Someone has to pay for it?

Gavin Morrice
Thinker’s Playground
2 min readFeb 5, 2020

There’s an increasing trend for consumers to avoid ads when viewing online content. Most young people know how to install an ad blocker on their devices to avoid having to see ads at all.

The globalisation of media content has raised the bar for all media outlets. The smallest have to compete with the largest for their market share of attention, but the larger outlets have much larger budgets for content creation. This makes it harder for independent content creators and journalists to grow and be heard over the larger ones.

Privacy laws are becoming much more stringent. Recent changes (e.g. GDPR, CCPA) make it much more difficult for online companies to collect and sell data about the people using their services, which has usually been a reasonable compromise between consumer and service provider until now.

Lastly, there’s an increasing expectation from consumers that online content will be available to them free of charge.

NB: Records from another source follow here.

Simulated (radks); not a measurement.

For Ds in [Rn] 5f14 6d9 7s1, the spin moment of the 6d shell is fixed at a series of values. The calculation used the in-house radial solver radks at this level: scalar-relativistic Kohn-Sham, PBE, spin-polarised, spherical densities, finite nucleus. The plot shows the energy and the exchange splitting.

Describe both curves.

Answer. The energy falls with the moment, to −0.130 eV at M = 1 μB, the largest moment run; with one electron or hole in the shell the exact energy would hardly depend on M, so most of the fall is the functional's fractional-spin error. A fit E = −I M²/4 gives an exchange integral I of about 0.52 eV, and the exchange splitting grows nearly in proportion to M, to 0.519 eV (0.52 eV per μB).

So increasingly, people are demanding higher quality content, available free of charge, with no obvious interruption from ads, and no data about them being collected and stored. These competing forces are at odds with each-other, and something has to give way.

The high-end publications (e.g. The Economist) have opted for a subscription-based model. Other platforms continue to ride the CPC ad wave, for the limited time it has left. More ominous though, are the publications that are keeping themselves alive through funding from interest groups or state funding.

The concentration of media ownership is gradually shrinking the sources of significant ideation globally.

Consumers should bear in mind that nothing comes to them free. If they are not willing to pay for a service, they give something else up in return for it.

If you are not the buyer, and you are not the farmer, you are the cow.